Eye Contact is a strange game

Are you demanding eye contact?

In Western society we perceive eye contact to be an important part of communication. However across different cultures eye contact is perceived differently.
Do we need to question our western neuro-typical ideas around insisting on eye contact ?


Within education we have been taught that it is important to gain a child’s attention prior to giving an instruction. To accomplish this we have come to the conclusion that we need the child to “look at me”. It is often assumed that those who do not conform by “giving eye contact/ maintaining eye gaze” cannot be paying attention. This often leads to targets being set around a child making eye contact .

Many are under the impression that “good looking” is directly related to “good listening”. However we all listen without looking throughout the day…

  • talking on the phone

  • listening to the radio/ Alexa

  • listening to podcasts

  • listening to audiobooks

  • listening whilst doing another task

And we often do this whilst on the move…
Stillness is also not a requirement for listening. Many people need to move to meet their sensory needs so that they can stay well regulated.

When we communicate there is so much more to this skill than meets the eye.
Teaching someone to “look” can be detrimental in achieving the actual skill we require.


When what we are often actually asking for is Visual Referencing which is so much more than the discrete skill of giving eye contact/ looking.

Visual Referencing requires us to use our sight to gain information about

  • your environment

  • your communication partner


For example:

Environment

  • check where toilets are

  • check where you can get food

  • If it is safe

  • are there visual supports (universal symbols such as toilet sign)

  • what is everyone else doing

Communication Partner

  • who you can talk to/ ask (do they look approachable/ friendly)

  • do I know anyone

  • are they interested in what I am talking about

  • do they understand what I am talking about

  • Is the conversation relevant/ important/ of interest to me

Image: child wearing blue goggles

Eye contact is not always advantageous even in cultures which perceive it to be important.

Across cultures people look away when they are thinking. So a break in eye contact may come not from emotion, but from the need to preserve cognitive resources.

Research has shown that complex verbal tasks appear to be more difficult for people trying to maintain eye contact with another person.
“Eye contact can deplete your mental bandwidth”


In conclusion:

  • if we put less emphasis on eye contact we can enable deeper thinking during a given conversation.
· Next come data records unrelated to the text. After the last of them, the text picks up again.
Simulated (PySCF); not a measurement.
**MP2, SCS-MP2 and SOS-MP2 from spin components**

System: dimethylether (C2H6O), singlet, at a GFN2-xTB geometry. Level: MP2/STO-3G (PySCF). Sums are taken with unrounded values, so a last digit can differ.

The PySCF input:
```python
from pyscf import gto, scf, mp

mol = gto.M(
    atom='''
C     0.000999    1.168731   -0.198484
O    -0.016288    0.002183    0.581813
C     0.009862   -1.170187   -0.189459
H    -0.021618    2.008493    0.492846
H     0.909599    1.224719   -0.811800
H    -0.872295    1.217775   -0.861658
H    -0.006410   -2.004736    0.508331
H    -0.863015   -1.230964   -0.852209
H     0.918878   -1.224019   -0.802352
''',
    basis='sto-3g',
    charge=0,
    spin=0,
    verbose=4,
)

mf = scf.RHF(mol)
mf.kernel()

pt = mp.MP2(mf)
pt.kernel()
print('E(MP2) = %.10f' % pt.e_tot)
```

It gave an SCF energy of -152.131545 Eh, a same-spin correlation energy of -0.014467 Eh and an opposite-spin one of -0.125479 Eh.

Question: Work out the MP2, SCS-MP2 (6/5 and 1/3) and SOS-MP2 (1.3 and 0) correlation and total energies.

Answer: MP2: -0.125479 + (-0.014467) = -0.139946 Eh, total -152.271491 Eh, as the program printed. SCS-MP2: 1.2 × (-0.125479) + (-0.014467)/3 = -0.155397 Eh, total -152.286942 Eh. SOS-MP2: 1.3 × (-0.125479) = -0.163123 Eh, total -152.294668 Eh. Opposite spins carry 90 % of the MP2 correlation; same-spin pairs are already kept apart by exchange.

  • using more eye contact might give better social feedback between conversational partners

  • looking at the face/ lips may help us hear what is being said

  • autistic people often find eye contact painful (are we causing harm by demanding eye contact)

  • in many cultures eye contact is seen as aggressive or intimidating

  • in many cultures when a person uses eye contact they are perceived as unapproachable, angry, unpleasant (are we considering and adapting to meet others cultural differences)



    …. It is time to move beyond eye contact and consider:

  • What are our purposes for expecting or "requiring" eye contact”?.

Are those purposes best served by the strategies that we employ?